That would be great. You’ll have 3 whole days to climb until he rises again.
40 days and 40 nights in the desert with no food and you reckon Jesus didn’t rub one out to lift his mood, yeah, OK
They’ve apparently never met a one armed roofer.
Shout out to my cousin Randy!
This is why you take the elevator to heaven and just fucking jerk it all the way up.
Who is gonna be below me? Nobody. Gonna wank it all the way up.
What if you wanted to go to heaven
But god said “your hands are full of penis.”
It’s obviously satire, but still, maybe it isn’t
https://stopmasturbationnow.org/weather/atmospheric-masturbatory-residue-at-unsafe-levels/
I should stop boiling my semen, they are beginning to notice
Holy shit.
Should People Who Masturbate Be Allowed to Vote? 457 comments
that’s why you take the stairway to heaven!
Well that website was fun lol.
Wait until the pedo priests head about this.

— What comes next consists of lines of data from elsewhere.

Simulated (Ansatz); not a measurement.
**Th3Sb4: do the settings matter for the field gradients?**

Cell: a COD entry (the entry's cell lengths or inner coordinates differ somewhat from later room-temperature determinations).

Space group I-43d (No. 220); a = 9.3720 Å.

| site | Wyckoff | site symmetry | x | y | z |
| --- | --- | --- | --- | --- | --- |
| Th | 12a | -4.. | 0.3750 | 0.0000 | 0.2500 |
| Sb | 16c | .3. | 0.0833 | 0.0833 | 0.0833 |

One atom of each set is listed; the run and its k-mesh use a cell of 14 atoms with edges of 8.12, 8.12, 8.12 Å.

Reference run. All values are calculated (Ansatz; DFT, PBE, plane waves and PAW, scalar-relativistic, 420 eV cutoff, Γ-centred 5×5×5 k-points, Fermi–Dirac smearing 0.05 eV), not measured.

You have to climb a ladder to get to heaven now?
Since when?
There is Jacob’s ladder in the bible, a prophetic dream sequence with various interpretations.
Jacob’s ladder the decorative body piercing is probably not what this meme had in mind, nor is it something you really wanna google at work for porn reasons, but it seems more fun to climb than their idea.
Of course not, helping priests climb to heaven is the altar boy’s job.